I totally believe in the power of prayer and have many testimonies in my own life of how God answered prayer.
To link the miraculous to uncut hair is reading something into scripture that does not exist- and that is what me and Pressing are talking about.
But to get the desired result, (being that our hair possess certain miraculous power when we pray), we change the word 'power' in 1Cor11:10
to mean dunamis.
Dunamis:
strength power, ability
inherent power, power residing in a thing by virtue of its nature, or which a person or thing exerts and puts forth
power for performing miracles
moral power and excellence of soul
the power and influence which belong to riches and wealth
power and resources arising from numbers
power consisting in or resting upon armies, forces, hosts
But the word is NOT Dunamis it is Exousia translated to authority-
Exousia means:
power of choice, liberty of doing as one pleases
leave or permission
physical and mental power
the ability or strength with which one is endued, which he either possesses or exercises
the power of authority (influence) and of right (privilege)

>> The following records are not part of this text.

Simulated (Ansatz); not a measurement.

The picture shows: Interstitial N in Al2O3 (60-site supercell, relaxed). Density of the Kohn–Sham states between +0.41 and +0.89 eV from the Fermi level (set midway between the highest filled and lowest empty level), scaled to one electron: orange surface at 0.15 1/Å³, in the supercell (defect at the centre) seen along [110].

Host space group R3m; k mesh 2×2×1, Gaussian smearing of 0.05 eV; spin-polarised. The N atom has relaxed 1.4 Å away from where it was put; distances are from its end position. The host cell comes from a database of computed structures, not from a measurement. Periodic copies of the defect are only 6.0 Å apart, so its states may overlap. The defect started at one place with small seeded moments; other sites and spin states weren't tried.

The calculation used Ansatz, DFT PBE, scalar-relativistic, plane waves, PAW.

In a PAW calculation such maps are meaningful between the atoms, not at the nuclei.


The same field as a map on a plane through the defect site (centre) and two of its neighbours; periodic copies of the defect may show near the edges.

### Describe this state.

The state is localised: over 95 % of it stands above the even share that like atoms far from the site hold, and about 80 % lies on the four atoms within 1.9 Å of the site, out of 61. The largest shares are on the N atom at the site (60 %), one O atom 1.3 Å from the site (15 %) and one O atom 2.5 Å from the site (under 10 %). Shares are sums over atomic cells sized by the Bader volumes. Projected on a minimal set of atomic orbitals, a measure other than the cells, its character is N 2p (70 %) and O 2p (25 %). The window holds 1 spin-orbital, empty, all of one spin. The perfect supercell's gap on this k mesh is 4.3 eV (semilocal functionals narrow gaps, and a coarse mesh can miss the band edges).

the power of rule or government (the power of him whose will and commands must be submitted to by others and obeyed)
universally
authority over mankind
specifically
the power of judicial decisions
of authority to manage domestic affairs
metonymically
a thing subject to authority or rule 4c
jurisdiction
one who possesses authority 4c
a ruler, a human magistrate 4c
the leading and more powerful among created beings superior to man, spiritual potentates
a sign of the husband's authority over his wife
the veil with which propriety required a women to cover herself
the sign of regal authority, a crown
a sign of the husband's authority over his wife matches the text in which the word exousia is used.